Tool Recoups Hotel Commissions
While collecting hotel commissions long has been a bane of both corporate travel buyers and travel agencies, a new tool devised by ECommissions Solutions has been developed and implemented in an attempt to expedite commission reconciliation.
The device, known as Kalypso, serves as an end-to-end commission recovery solution. Paul Hoffmann, president of ECS, said that the tool is a way for corporate travel departments, agents and accounting staffs to completely capture hotel segment data, which can be used toward boosting commission recoveries and cutting down on their retrieval time. "One of the biggest challenges is the collection of data of non-ARC accountable documents, such as hotel and car, and the issue of those segments making it into the back office accounting system" Hoffmann said. "Rarely, if ever, does the hotel segment data at the agency or CTD level match or reflect what's in the back office."
While the Airlines Reporting Corp., or ARC, serves as a clearinghouse for air commissions, the hotel and car segments do not have a similar body acting on their behalf, which makes data reconciliation that much tougher. "We have statistically found in our client group that anywhere from 15 percent to 50 percent of hotel segments don't make it into the back office," Hoffmann said. "We are enhancing the corporate and travel agencies' hotel data to make sure that the travel management reports are accurate. Data integrity is as important as the reconciliations and, sometimes, the commission collection."
"Buyers may have an interest" in these recouped hotel commissions, according to John Caldwell, president of travel management consulting firm Caldwell Associates, "but it's not going to drive the program. They can make some additional revenue on commissions, but commission retrieval at the hotel level is not the item it used to be years ago. Large global programs are net of commissions, so that cuts down on the number of commissions. There's still commission on the non-preferred properties where it's not net, but the whole idea about preferring a property or chain is to get the front-end price as low as possible absent the hotel commission."
One component of the ECS tool is its midoffice snapshot, which captures all of the reservations, changes and cancellations made on the global distribution systems. The technology is laid on the agent's desktop and every night a snapshot is taken of all the day's hotel bookings. "We now have the most current, active data element in the passenger name record up to their departure," said Hoffmann, "so we don't care about what's in the back office—we are making it easier on the agent because we are grabbing every single hotel segment at the point of sale."
Tzell Travel Group, the corporate travel division of CNG Travel Group, incorporated the tool at the beginning of the year "It's done a fantastic job on hotel commission reconciliation. We are extremely satisfied," said Willie Lynch, Tzell Travel Group's CFO. "Our agents don't have to go through all these unclaimed reports anymore to identify which bookings belong to them." Lynch said that before employing the ECS tool, it had a 40 percent match on bookings to agents. Post-ECS, that number reached 75 percent.

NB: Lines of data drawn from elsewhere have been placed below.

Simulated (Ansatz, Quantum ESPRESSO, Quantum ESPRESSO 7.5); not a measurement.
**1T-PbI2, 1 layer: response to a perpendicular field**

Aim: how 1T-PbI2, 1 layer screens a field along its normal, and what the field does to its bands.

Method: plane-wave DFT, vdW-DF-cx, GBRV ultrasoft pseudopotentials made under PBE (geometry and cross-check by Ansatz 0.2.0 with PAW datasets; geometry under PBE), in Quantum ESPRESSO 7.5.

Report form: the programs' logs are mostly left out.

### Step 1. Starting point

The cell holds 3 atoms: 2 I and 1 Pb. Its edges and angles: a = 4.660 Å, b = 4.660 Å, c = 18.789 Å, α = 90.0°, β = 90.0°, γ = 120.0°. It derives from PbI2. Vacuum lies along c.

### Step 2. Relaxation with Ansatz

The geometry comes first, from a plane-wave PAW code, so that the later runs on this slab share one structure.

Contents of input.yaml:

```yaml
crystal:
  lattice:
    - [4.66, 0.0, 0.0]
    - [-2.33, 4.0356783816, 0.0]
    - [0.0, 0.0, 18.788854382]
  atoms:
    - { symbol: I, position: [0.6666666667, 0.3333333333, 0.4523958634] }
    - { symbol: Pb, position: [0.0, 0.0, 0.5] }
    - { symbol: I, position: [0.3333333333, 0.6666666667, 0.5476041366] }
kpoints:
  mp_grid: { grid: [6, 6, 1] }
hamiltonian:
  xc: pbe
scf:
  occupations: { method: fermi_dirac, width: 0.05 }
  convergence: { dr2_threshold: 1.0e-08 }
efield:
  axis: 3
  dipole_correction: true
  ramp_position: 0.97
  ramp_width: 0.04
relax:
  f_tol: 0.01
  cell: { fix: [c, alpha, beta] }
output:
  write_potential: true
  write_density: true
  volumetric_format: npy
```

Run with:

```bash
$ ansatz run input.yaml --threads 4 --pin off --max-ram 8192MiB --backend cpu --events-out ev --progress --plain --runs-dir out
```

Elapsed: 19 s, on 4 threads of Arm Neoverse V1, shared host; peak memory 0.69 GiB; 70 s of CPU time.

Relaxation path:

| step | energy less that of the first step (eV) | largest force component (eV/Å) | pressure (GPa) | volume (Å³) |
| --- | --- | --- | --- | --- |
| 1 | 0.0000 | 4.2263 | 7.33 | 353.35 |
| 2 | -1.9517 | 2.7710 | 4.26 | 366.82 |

"We used to have to match checks and bookings to booking information in the back office that runs off the interface from Sabre," said Lynch. "In effect, the back office wasn't capturing as many bookings as the ECS tool could. The midoffice snapshot interfaces with Sabre and extracts information far cleaner than our back office. The tool probably captured about 40 percent more booking information than we had in our back office."
The tool extracts data with assistance from Perot Systems and performs the daily administrative duties that accompany commission retrieval. "We have a relationship where they consolidate the commission payments for agencies," Hoffmann said. "A hotel contracts with them and they are responsible for collecting their stay data from the hotel systems and then pay the commissions on their behalf. Once we find that the payment item is missing, after 50 days we automatically send out a notice to the hotel requesting commission payment." Hoffmann said that if a response isn't received, another request is fired off after 90 and 120 days. Added Tzell's Lynch, "We are seeing checks come in now that have dunning notices attached, so it basically has started to kick the hotels to get more commission in."
Hotels also are taking notice of the ECS tool. "Hotels find that the service makes their lives easier," according to Hoffmann. "Whereas some hotels only paid on receipt of invoice, now the automated request function urges them to pay in a more timely fashion."
Lynch also said that before employing the ECS tool, the company was recouping between 6.5 percent to 7 percent of hotel commissions after 45 and 60 days. Now, he said, that range has jumped to between 8 percent and 9 percent. "The hotels are so fragmented that to say you're ever going to connect 100 percent is unrealistic."
The strategic alliance between ECS, CTS Systems and Perot Systems provides an end-to-end commission retrieval service. Atlanta-based CTS Systems intertwines with ECS' tool and provides another level of tracking and reconciliation. It is also responsible for the automated dunning requests submitted to delinquent hotels.
Other companies now using the ECS tool include the Hickory Consortium, JourneyCorp Travel, Tailor Made Travel, Traveleaders and a number of ARC-accredited Corporate Travel Departments.
Among the CTDs is Moog Travel, the travel arm of the East Aurora, N.Y.-based manufacturer of military components. "We don't have resources to buy a lot of software, so to outsource hotel commission tracking is great," said Kathy Hall-Zientek, manager of travel services for Moog Inc., which has $12 million in T&E spend. Moog signed on to use the tool in mid-March. "For April, we had an oversight of 300 hotels that we never captured in the back-office system," she said. "We expect there will be a 30 percent increase on the number of returned commissions. One of the best perks of the tool is the physical retrieval of the commissions, "We get one check, which I love," said Hall-Zientek. "It's all one consolidated amount."
One outgrowth of the tool is the residual data that can be used by corporations during rate negotiations. Said Tzell's Lynch, "The value-add is higher now. The data received allows us to look at what hotels are good and bad. We now have a blacklist where if a hotel isn't going to pay us, then there is no point of our agents booking with them."